Every Hurt is Three Hurts
On how thoughts, emotions, and the body weave into one another—and how simply observing them can begin to untangle the knot.
This morning, while scrolling through Instagram, I discovered that a TV commercial I had lent my voice to no longer carried my voice. It had been replaced with someone else’s. Naturally, I felt a wave of disappointment. And, as always, the part of me that watches myself was quick to notice what thoughts and feelings rushed in alongside the disappointment. There was a sinking sensation — but very briefly. It didn’t even last a second. I was steady enough in my practice not to dwell on the lost opportunity. As far as I was concerned, the episode was over.

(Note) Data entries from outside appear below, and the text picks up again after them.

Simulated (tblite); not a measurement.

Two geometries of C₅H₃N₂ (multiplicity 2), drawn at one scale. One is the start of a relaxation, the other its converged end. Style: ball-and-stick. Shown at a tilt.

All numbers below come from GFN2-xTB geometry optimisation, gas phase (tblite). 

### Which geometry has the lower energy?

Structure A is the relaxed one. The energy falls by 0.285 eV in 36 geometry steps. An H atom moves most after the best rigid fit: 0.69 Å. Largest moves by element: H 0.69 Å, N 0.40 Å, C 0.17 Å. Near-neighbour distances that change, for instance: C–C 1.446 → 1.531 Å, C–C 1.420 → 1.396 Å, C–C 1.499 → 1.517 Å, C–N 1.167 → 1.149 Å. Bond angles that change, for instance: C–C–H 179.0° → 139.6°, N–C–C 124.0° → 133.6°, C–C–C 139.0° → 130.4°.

But it wasn’t really over. During my physiotherapy later, I found myself changing the music three times. Normally, I never switch tracks until an album has played all the way through. But today nothing seemed to sit right until I landed on the soundtrack of Arth — Jagjit Singh at his best. Even then, though the music calmed me, I remained slightly unsettled. What struck me was this: although I had no lingering disappointment, no conscious thoughts circling around the rejection, my mind was still affected. It had been nudged off balance, and it was subtly performing in an unsettled way.
That’s when I realized something. When something unpleasant happens to us, we usually assume it’s our emotions that take the hit. And often they do. But today I could see more clearly that the mind itself is even more affected. Even when I wasn’t feeling disappointed, even when I wasn’t thinking about the incident at all, the impact was still there, quietly playing out in the background.
The mind has a way of absorbing shocks and carrying them forward, even after the immediate feelings have burned out. It’s a little like how the body holds tension after an accident — long after the bruises have healed, the muscles remember. The mind too remembers. Not always as thoughts, but as a kind of background static that colors everything we do. We may not be actively disappointed anymore, but the rejection has left a residue. It changes the texture of our attention. It makes the mind restless, unable to settle into its usual grooves.
This is why we often think we’ve “moved on” from something, only to find ourselves irritable or distracted later, without knowing why. The event has left an imprint. The conscious mind let it go, but the deeper layers haven’t caught up yet.
What interested me even more was noticing how and when the mind finally settled. It wasn’t immediate, even after I thought the matter was behind me. The music helped, yes, but it was not just the music—it was time, it was breath, it was the body quietly adjusting itself back to balance. At some point, without my willing it, the restlessness simply lost its grip. The thoughts had already gone, but the mind needed longer to unclench. It was as if the mind had to run through its own cycle before it could fall silent again.
That sinking feeling in the chest was real. It was as if something had suddenly pulled downwards inside me, a brief but heavy tug, before vanishing. I suppose that is what emotions do—they have a physical life of their own, however fleeting. And in that instant, disappointment was not just an idea; it was a weight, a sensation, lodged in the body.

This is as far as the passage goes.